Thaw frozen sauce over low heat on stovetop. Boil pasta until al dente, drain and reserve ½ cup cooking water. Add sauce to cooked pasta, adjusting consistency with up to ½ cup pasta cooking water. Serve immediately.

Saturday, May 23, 2009

Sloppy BBQ Joes

Quick and Easy!


1lb lean ground beef
1 small onion, chopped (about 1/3 cup)
1 cup barbecue sauce (I used Sweet Baby Ray's Honey Barbecue Sauce)
1 can (15oz) spicy chili beans, undrained (Shaw's brand)
12 sandwich buns, split
3/4 cup shredded Cheddar cheese

1.In skillet, cook beef and onion over medium high heat 5 to 7 minutes, stirring occasionally,until beef is thoroughly cooked; drain.

2. Stir in barbecue sauce and chili beans. Heat to boiling. Reduce heat to low; simmer uncovered 10 to 15 minutes, stirring occasionally, until slightly thickened.

3. Spoon mixture into bottom of buns, sprinkle with cheese.

Wednesday, May 20, 2009

Buffalo Turkey Calzones

1 lb pizza dough (homemade or not)
2 heaping cups of shredded turkey (or chicken)
1/4 cup thinly sliced red onion
1 heaping cup shredded mozzarella
1/4 cup blue cheese crumbles
1/3 cup Frank's Red Hot Sauce
2 tablespoons ranch dressing

Cut pizza dough into four pieces and roll into circles. Mix everything else together until well incorporated. Place about 3/4 a cup of filling onto dough circles. Pull dough over filling forming a half moon shape. Pinch edges to keep filling from leaking out.

To freeze: Pop into the freezer on a cookies sheet. When frozen, put into labeled bags. To bake, put frozen calzones on a foil lined baking sheet, pop into a preheated 400' oven, and bake about 35-40 minutes.

Serve with carrot and celery sticks with blue cheese or ranch dressing or a green salad.

Monday, May 18, 2009

Pineapple Sesame Chicken

This recipe is based on my friend Jeff's delicious meal, with many changes by me.

Ingredients
1 cup all-purpose flour
1/2 cup toasted sesame seeds, divided
1 teaspoon black pepper
1 teaspoon Chinese five-spice powder
1 teaspoon red curry powder
2 large skinless, boneless chicken breast halves - cut into chunks
vegetable oil
4 tablespoons teriyaki sauce
1 can pineapple chucks in their own juice
1 bag frozen veggies (broccoli, snow peas, red peppers, carrots, etc.)
1 tablespoon sesame oil

In a large resealable plastic bag, combine flour, sesame seeds, black pepper, five-spice powder, and red curry powder. Place a few pieces of chicken at a time into the bag, and shake to coat. Remove to a platter.
Heat vegetable oil in a large skillet or wok over medium-high heat. Place chicken into skillet, and brown on both sides, about 5 minutes. Remove chicken, and set aside. Drain pineapple (reserve juice).Pour pineapple juice in sauce pan on medium heat. Add 1/2 cup water, teriyaki sauce, sesame oil and remaining flour coating from plastic bag. Bring to a boil, stir with a whisk and reduce (about 15 minutes). Combine chicken, frozen vegetables, pineapple chucks and sauce (toss to mix) into a 9 x 13 pan and cook in oven at 350 degrees for 30 minutes.

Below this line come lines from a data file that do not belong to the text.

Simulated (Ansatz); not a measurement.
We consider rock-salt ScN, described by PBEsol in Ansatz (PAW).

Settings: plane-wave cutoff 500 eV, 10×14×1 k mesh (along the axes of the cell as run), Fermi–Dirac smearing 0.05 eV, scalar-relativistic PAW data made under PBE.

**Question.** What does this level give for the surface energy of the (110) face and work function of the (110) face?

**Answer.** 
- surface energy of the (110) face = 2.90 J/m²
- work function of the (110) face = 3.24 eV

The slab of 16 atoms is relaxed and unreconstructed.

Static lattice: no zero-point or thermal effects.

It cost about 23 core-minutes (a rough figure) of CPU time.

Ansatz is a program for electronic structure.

Serve with rice and Chinese noodles.

Sunday, May 17, 2009

Toasted Sesame Chicken and Vegetable Stir-Fry

This is a favorite in our house. It's super quick, easy and healthy!

Ingredients
Assorted veggies
1 lb. chicken breast, cut into small pieces
1/2 bottle Kikkoman Toasted Sesame Quick & Easy Marinade
1 tbsp. sesame oil (you can substitute another oil, but sesame oil gives the chicken extra flavor)
1 1/2 cup rice (any type)

Directions
  1. Marinate chicken pieces in marinade (enough to coat them) at least 1/2 hour, but I usually marinate overnight.
  2. Saute marinated chicken in sesame oil until cooked through, which should only take a few minutes. Remove chicken and cover to keep warm.
  3. Heat another tablespoon of oil (any kind) in skillet, add a few tablespoons of water with the vegetables cover and steam to desired tenderness.
  4. Add chicken back to the vegetables and coat with remaining sauce (provided). Remove from heat.
  5. Place mixture over rice and enjoy!

Notes: I marinated the chicken in the sauce before freezing them. Also, the Kikkoman Toasted Sesame Marinade is pretty hard to find. I checked Hannaford, Price Chopper and SuperWalmart, but didn't have any luck until I checked at Shaw's. Also, this sauce is extremely versatile and tastes fantastic on salmon, steak and in turkey burgers!

Monday, May 4, 2009

Cheese Enchiladas with Mole Sauce


Serves 8

2 Tablespoons oil
2 medium onions, chopped – about 2 cups
2 cloves of garlic, minced
¼ cup chili powder
2 Tablespoons brown sugar
¾ teasp cinnamon
1 15oz can diced tomatoes (pureed would work too for a smoother sauce)
2 cups water
3 Tablespoons cocoa powder
3 Tablespoons peanut butter

16 oz Monterey Jack Cheese, shredded
16 8-inch tortillas

To make sauce, sauté onions in oil until soft and golden – about 12 mins over medium heat. Add garlic, chili powders, sugar and cinnamon and cook for about a minute. Add tomatoes, water, cocoa, and peanut butter. Simmer over low heat for 15 minutes. Salt and pepper to taste.

You will need two 9x13 pans. Preheat oven to 350’. Pour about a cup of mole into the bottom of each 9x13 pan. Take a tortilla and place 2 ½ Tablespoons of cheese along the center of the tortilla. Roll up and place seam side down in pan. Reserve about 2/3 cup of cheese. Repeat with remaining tortillas, placing 8 enchiladas in each pan. Cover with remaining sauce. Sprinkle 1/3 cup of cheese across each set of enchiladas.

Bake 20 minutes or until sauce is bubbly and cheese melts.

Indian Vegetable Curry

This is my own recipe, inspired by wonderful restaurant dishes I've had.

1 medium onion, chopped
12 oz slice mushrooms
1 cup cauliflower (frozen is okay but fresh is better)
1 bag fresh spinach
1 15 oz can diced tomatoes
1 15 oz can garbanzo beans
1/2 cup raisins
1/2 cup cashew pieces
1/4 cup fresh cilantro leaves
1 teaspoon cinnamon
2 tablespoons vegetable oil
1 - 2 tablespoons Patak's Mild Curry Paste (from Shaw's)

In a large saute pan, heat oil over medium high heat. Add onions and mushrooms and cook until onions begin to caramelize. Add cauliflower, spinach, cinnamon, beans and tomatoes and cook until spinach begins to wilt, about 5 minutes. Add raisins, cashews and curry paste (1 tbsp is mild, 2 is medium, etc.). Cook, stirring often, on medium low heat for about 10 minutes. Stir in cilantro. Serve with rice.